“The Best Is The Enemy Of The Good” ~ Voltaire, A wise Italian
Good morning friends. The title of this morning’s post is from the opening line of a poem by Voltaire entitled, “A wise Italian”. As a very creative person my drive for perfection often leaves me miserable. One minute I’m in awe, the next minute I’m tearing it apart again. However, I noticed that as I grew older, I am not as cruel with myself as I used to be; as a result, I have developed strategies that enable me to stop wisely. The quest for perfection is not of itself the problem, the motive is the one to be brought up for cross examination. Our motives play a big role in what we do, and it has a very interesting way of providing satisfaction or despair.
With that in mind, let us consider this passage from one of Luke’s letters:
Now a certain Jew named Apollos, born at Alexandria, an eloquent man and mighty in the Scriptures, came to Ephesus. This man had been instructed in the way of the Lord; and being fervent in spirit, he spoke and taught accurately the things of the Lord, though he knew only the baptism of John. So he began to speak boldly in the synagogue. When Aquila and Priscilla heard him, they took him aside and explained to him the way of God more accurately. And when he desired to cross to Achaia, the brethren wrote, exhorting the disciples to receive him; and when he arrived, he greatly helped those who had believed through grace; for he vigorously refuted the Jews publicly, showing from the Scriptures that Jesus is the Christ.

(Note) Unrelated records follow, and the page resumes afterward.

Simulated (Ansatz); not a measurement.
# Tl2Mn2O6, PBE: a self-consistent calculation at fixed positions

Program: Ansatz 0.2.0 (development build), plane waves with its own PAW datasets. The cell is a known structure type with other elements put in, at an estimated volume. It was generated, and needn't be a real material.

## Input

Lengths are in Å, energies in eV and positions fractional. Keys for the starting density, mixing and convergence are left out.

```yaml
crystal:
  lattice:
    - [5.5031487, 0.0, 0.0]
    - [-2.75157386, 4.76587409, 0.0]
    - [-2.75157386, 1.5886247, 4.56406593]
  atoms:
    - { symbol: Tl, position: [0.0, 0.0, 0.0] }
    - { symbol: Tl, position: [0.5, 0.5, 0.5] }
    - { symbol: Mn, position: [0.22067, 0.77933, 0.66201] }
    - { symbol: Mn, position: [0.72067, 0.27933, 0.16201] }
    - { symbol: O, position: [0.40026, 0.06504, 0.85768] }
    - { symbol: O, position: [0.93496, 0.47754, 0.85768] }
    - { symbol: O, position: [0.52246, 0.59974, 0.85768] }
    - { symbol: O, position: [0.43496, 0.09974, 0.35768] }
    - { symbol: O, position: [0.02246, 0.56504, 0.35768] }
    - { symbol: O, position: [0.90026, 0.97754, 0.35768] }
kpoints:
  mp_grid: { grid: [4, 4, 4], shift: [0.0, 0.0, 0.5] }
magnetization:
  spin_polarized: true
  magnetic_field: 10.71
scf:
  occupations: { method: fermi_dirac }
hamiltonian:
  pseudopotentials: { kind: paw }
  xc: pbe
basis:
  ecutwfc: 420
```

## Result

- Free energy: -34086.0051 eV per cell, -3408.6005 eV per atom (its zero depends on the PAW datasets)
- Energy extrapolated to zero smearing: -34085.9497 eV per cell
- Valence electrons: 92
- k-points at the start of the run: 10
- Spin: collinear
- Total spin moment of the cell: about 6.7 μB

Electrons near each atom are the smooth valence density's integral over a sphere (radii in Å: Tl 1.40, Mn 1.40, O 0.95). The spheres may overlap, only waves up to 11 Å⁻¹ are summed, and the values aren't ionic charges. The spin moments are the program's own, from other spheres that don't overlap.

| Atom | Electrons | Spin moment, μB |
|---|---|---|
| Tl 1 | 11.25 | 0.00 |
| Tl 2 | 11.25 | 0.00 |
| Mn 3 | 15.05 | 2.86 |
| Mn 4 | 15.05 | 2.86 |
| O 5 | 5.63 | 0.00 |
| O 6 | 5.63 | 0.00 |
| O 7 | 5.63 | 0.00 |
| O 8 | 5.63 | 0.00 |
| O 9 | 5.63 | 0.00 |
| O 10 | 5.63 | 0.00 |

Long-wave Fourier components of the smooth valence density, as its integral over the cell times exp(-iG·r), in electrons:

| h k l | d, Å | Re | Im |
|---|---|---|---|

Apollos was very good at what he knew, albeit limited, but his passion and drive kept him innovative and relevant. He was able to engage effectively, putting forward a very convincing case for what he knew and believed. Then through divine providence his
gift finally made room for him
He found favour with Priscilla and Aquila. He was humble enough to appreciate their investment in his ministry, and through their love and mentorship, his work was greatly enhanced.
I guess the secret is to start where we are, and to make the most of what we have. As long as our motivation is good, our work will be pleasing to God and it will provide benefits to humanity; thereby withstanding the tests of time. Dear friends, in God’s kingdom it’s all about His purpose, and not our ego. Paul made this very interesting statement in his effort to encourage friends in Corinth to be mindful of the motivation behind their work:
each one’s work will become clear; for the Day will declare it, because it will be revealed by fire; and the fire will test each one’s work, of what sort it is.
In closing I’ll leave you with this thought from the book of proverbs. It has always served as a yardstick for appraisal of what I do:
Do you see a man who excels in his work? He will stand before kings; he will not stand before unknown men.
I pray that our work will stand before the King of kings on His return. Amen.